Each year, we hear dire projections on the solvency (or lack thereof) of the Social Security Trust Fund. This is of interest citizens of all wealth levels since we all have paid into this program and expect some return on that investment. But greater longevity for these citizens means that the Social Security system will pay out more than was originally projected. Something has to give. We will need to cut benefits or increase money flowing into the program if it is to be perpetuated into the future.
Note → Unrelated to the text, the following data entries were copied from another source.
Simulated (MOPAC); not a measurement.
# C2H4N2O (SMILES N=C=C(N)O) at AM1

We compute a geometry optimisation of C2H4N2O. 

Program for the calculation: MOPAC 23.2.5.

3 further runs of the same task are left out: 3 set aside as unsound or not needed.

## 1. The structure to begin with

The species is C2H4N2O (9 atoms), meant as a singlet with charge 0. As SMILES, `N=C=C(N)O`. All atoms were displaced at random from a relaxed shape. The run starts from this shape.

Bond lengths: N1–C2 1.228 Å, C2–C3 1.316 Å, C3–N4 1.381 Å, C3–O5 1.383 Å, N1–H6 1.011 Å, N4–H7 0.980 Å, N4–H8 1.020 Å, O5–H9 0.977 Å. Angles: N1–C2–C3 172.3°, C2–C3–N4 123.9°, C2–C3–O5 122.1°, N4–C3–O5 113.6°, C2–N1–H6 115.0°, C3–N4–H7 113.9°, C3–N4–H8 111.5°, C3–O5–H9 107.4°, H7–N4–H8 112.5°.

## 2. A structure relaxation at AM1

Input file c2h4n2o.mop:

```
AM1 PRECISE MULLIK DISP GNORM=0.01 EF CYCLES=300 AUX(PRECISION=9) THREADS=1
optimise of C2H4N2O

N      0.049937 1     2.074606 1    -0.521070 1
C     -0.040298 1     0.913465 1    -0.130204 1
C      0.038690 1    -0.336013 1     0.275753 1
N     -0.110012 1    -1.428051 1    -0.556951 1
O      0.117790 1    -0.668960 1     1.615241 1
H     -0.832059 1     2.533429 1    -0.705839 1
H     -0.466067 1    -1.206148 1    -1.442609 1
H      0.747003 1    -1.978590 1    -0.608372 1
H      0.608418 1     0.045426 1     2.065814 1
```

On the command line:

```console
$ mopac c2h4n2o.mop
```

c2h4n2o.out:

Today, Morningstar.com posted a short article on the subject that provides a good overview of the issue, while doing away with panicky language, and offering some potential solutions. The takeaway: This is a fixable problem, even if partisan politics mean that we will have to wait for a compromise solution well into the future.
In this article, Morningstar states that while the Social Security Trust Fund will be "insolvent" in 2035, "that doesn’t mean the program will have no money left to pay benefits. Rather, this forecast references the year when the enormous Social Security trust fund reserves (currently $2.78 trillion) would be depleted." After that, the money flowing into the fund would be sufficient to pay only 83% of current benefits.
Clearly a better solution is needed. So, what are the options?
Extending the age for receiving full benefits (full retirement age) is one such solution. A similar extension of the full retirement age was enacted in 1983. With citizens generally living longer, there is some logic to this thinking.
The other option is to raise the cap on income that is subject to social security taxes. Since inflation raises wages over time, it also makes some sense to index the taxable maximum income subject to social security tax.
With solid logic underpinning aspects of each approach, a compromise is the most likely outcome. Just don't expect action to be taken by Congress anytime soon.
Given the apparent state of flux for future benefits, consumer advocate Clark Howard was asked if this changes his recommendation of waiting to claim benefits until age 70. His answer make sense: “The odds overwhelmingly show that a lot of us are going to live a lot longer than we thought. So the best time to take Social Security is to wait as long as you possibly can."
Supporting this conclusion is data from the Social Security Administration. "The average 65-year-old man will live 84.1 years; the average 65-year-old woman will live 86.7 years." So, Social Security payments may last some 25 years, or more, for today's retirees, and those payments are indexed to inflation.
Since one can start claiming benefits at age 62, waiting until age 70 clearly has an opportunity cost of not receiving eight years of benefits! There is, therefore, breakeven age when the sum of higher benefits after age 70 is higher than the missed benefits before age 70. That age is 79.
Social Security is an important portfolio component for many individuals with unique (inflation indexing) characteristics. And while each recipient has their own unique set of circumstances, optimizing this aspect of their finances might be among the most important.